Now in strict theory we should have 8192 (256 * 1024 * 4 = 1048576 bytes of data / 128 byte cache line), but macOS does some heavy hardware memory prefetching. So a total 65 L1D load misses, which happens during 8 context switches across 2 efficiency cores, means we’re going to have to accept that we won’t know exactly how these exactly occurred.
But compared with the 246k - by the way, this means we have a cache miss on almost each of the 262k iterations - we’re doing pretty well!

Next we’ll sum all the elements of a matrix that are stored in row-major order, first iterating through each row, and then through each column.
When we iterate through a row, we expect great cache performance as these elements are all next to one another in the cache. By column it’s less predictable generally: we could have multiple rows mapped to different cache lines and still have many hits, but chances are that we’re going to have many more misses without this focus on contiguous elements.
We’ll up the memory requirements to 256 MB by using a 8192 * 8192 matrix of 32-bit integers. The stride is an entire row of size 32 kB, so our 128/64 kB caches should be able to hold only a few rows.
int n = 8192; // n x n x 4 (int) = 256 MB
int *m = mallocFillSleep(n * n * sizeof(int));
// jump row per iteration
int sum = 0;
for (int col = 0; col < n; col++) {
for (int row = 0; row < n; row++) {
sum += m[row * n + col];
}
}
// iterate full row
int sum2 = 0;
for (int row = 0; row < n; row++) {
for (int col = 0; col < n; col++) {
sum2 += m[row * n + col];
}
}
sleep(1);
free(m);
The difference between iterating the rows vs columns is 1 million vs 55 million L1 data cache misses.
The fun news about this problem is that the OS decides to move our problem to the P-cores. I wish I knew exactly how this was determined, but for now I’m just going to assume that “busy work * time spent” is what is going to get you off the E-cores.

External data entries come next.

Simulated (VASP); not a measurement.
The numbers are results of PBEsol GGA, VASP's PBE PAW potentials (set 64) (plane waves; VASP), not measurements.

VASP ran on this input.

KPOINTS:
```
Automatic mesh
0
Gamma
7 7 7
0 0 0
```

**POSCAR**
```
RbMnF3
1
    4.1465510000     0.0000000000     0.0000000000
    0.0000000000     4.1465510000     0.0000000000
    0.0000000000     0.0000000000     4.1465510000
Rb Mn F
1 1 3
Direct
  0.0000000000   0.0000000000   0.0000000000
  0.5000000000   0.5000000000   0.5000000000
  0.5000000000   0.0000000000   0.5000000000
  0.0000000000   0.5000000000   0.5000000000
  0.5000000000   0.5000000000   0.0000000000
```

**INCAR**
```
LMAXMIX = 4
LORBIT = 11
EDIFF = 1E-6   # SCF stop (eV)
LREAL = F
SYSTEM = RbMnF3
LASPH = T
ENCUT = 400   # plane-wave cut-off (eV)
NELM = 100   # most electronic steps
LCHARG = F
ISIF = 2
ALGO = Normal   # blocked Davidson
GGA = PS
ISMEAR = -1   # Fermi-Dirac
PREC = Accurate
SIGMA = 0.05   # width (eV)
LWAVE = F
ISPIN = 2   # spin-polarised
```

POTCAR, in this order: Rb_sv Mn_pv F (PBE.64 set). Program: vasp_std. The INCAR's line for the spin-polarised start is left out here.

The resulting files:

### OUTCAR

Array of Structs (AoS) vs Struct of Arrays (SoA) is a fundamental different in data structure which concerns “how” you store related elements.
The classic object-oriented approach would be more in line with making structs/objects/classes that have many attributes, and if you happen to have many of these, these are stored in an array. Strictly speaking, the object-oriented angle would be more about grouping function and mutation directly with the data, but I will conveniently ignore this to bash OOP a little.
Iterating large structs to extract only parts of the information is a little like iterating by column in the prior example: most of what you’ve pulled into the cache is irrelevant for the next iteration. If you have systems that iterate a large number of these elements and only care about a small part - such as physics engines needing an object’s transform and velocity but not material information - then it makes more sense to store the constituent parts in arrays and actually make use of the spatial locality.
Gaming is one industry that cares a lot about this, having kickstarted the mainstream enthusiasm with the introduction of Data-Oriented Design, though there are others of course.
typedef struct {
int id;
float x, y, z;
char name[512];
} Entity; // Entity[] = AoS
typedef struct {
int *ids;
float *xs;
float *ys;
float *zs;
char *names;
} EntityList; // SoA
int n = 8192;
// single list of entities
Entity *entities = mallocFill(n * sizeof(Entity));
// single struct of many lists
EntityList list = {
.ids = mallocFill(n * sizeof(int)),
.xs = mallocFill(n * sizeof(float)),
.ys = mallocFill(n * sizeof(float)),
.zs = mallocFill(n * sizeof(float)),
.names = mallocFill(n * 512 * sizeof(char)) // for arguments sake
};
// iterate all structs, summing just xs
int sum = 0;
for (int i = 0; i < n; i++) {
sum += entities[i].x;
}
// iterate only the xs
int sum2 = 0;
for (int i = 0; i < n; i++) {
sum2 += list.xs[i];
}
sleep(1);
free(entities);
free(list.ids);
free(list.xs);
free(list.ys);
free(list.zs);
free(list.names);
In the example here, we have 8192 entities stores as AoS and SoA and we sum up all the x positions. The result is 35 vs 8k misses, so even if this example is contrived and basic, it’s good to see that our intuition of performance gains when actually making use of the cache holds.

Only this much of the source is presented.